Wells Fargo’s hometown on Tuesday became the latest entity to cut ties with the financial powerhouse amid fallout over a phony accounts scandal that has rocked the nation’s third largest bank in assets.

SAN FRANCISCO (CN) – Wells Fargo’s hometown on Tuesday became the latest entity to cut ties with the financial powerhouse amid fallout over a phony accounts scandal that has rocked the nation’s third largest bank in assets.

The San Francisco Board of Supervisors unanimously approved a resolution suspending the city’s commercial banking with Wells Fargo for two years and requiring the bank submit a redress plan for affected San Francisco customers before it will reconsider doing business with the financial giant.

“We need a new approach here in San Francisco,” said District 11 Supervisor John Avalos, who sponsored the measure. “This resolution is about cutting ties with many of the services the city and county receives from Wells Fargo.”

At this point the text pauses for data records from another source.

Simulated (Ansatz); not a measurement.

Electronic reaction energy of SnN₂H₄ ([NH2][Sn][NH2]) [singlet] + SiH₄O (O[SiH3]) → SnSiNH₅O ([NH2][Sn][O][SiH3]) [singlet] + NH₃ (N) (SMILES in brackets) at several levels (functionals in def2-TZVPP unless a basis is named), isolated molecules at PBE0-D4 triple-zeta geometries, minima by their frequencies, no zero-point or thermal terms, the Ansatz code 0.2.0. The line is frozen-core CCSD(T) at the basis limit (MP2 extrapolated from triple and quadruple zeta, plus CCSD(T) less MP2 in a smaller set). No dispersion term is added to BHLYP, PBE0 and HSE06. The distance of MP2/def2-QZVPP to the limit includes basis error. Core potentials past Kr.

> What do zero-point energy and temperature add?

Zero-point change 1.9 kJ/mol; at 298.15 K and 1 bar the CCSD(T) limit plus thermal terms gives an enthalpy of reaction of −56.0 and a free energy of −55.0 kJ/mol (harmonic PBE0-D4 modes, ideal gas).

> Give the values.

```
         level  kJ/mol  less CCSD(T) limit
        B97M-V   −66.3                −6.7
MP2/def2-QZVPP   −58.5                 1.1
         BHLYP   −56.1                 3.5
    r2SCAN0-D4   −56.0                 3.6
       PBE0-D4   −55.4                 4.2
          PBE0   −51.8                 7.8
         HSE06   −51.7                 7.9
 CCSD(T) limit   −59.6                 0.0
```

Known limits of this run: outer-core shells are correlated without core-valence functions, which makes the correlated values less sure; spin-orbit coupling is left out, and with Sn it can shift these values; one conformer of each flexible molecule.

In September, Wells Fargo agreed to pay $185 million to settle claims that its employees opened millions of unauthorized deposit and credit card accounts for customers in order to meet aggressive sales quotas.

Embattled CEO John Stumpf resigned in October after intense criticism over the bank’s failure to penalize top executives that oversaw the program.

The bank fired some 5,300 lower-level employees and ended its sales quota program in September, but few executives faced consequences for overseeing the “Gr-Eight” initiative, which encouraged employees to open at least eight accounts for each customer and disciplined employees that failed to meet daily sales quotas.

Under the terms of the board’s new resolution, Wells Fargo will not be considered for the city’s securities investments or repurchasing agreements for the next two years.

The resolution also urges the city’s retirement board to terminate all financial dealings with the bank.

The city chose not to cut Wells Fargo from underwriting its bonds or providing liquidity and credit support, based on a recommendation by the city’s controller that such a move could burden the city with higher costs.

However, Avalos said the board is not taking ending those ties with the bank off the table. The board will revisit the issue on July 1, 2017, to see if Wells Fargo has responded to the city’s request for a redress plan and details on how many San Franciscans were impacted by the scandal, he said.

“If no action is taken by July 1, further sanctions should be taken against Wells Fargo,” Avalos said.

In a Dec. 7 letter, the San Francisco Chamber of Commerce urged the board not to approve the resolution sanctioning Wells Fargo and cutting ties with the San Francisco-based bank.

Jim Lazarus, the chamber’s senior vice president of public policy, said the banking oversight system has already investigated and penalized Wells Fargo, and that the bank has taken steps to correct the sales practices that led to a breach of trust with customers.

“For the city and county of San Francisco to weigh in now does nothing to protect the bank’s customers or the general public,” Lazarus wrote. “In fact, what the resolution calls for is a series of steps that could put thousands of San Franciscans out of work.”

Wells Fargo is the city’s largest private employer, with 8,000 employees in San Francisco and 17,000 in the greater Bay Area, according to the chamber.

Lazarus noted that the bank has also been one of the region’s largest charitable donors, making more than $100 million in gifts over the last five years to Bay Area schools and nonprofits.

Despite those pleas from the business community, members of the city’s legislative board seemed to agree that the bank should be penalized for its conduct.

“It’s important for the city of San Francisco to say this is unacceptable,” District 6 Supervisor Jane Kim said at Tuesday’s meeting. “We expect far more from the institutions that are actually profiting off of our taxpayer dollars. We should be sanctioning Wells Fargo to the best of our ability so they understand there are penalties for defrauding our residents here.”

Wells Fargo first opened for business in San Francisco in 1852, in the midst of the California Gold Rush. Its headquarters remain at 420 Montgomery Street, where it was first established more than 150 years ago, according to a company memo provided to the board.

In September, the state of California’s treasurer also announced it would immediately suspend securities investments with Wells Fargo and stop using the bank as an underwriter for the sale of state bonds.

A consulting firm concluded in October that the bank could lose $212 billion in deposits and $8 billion in revenue over the next 18 months because of the scandal, according to Forbes.

Wells Fargo spokesman Arati Randolph did not respond to an email seeking comment Tuesday afternoon.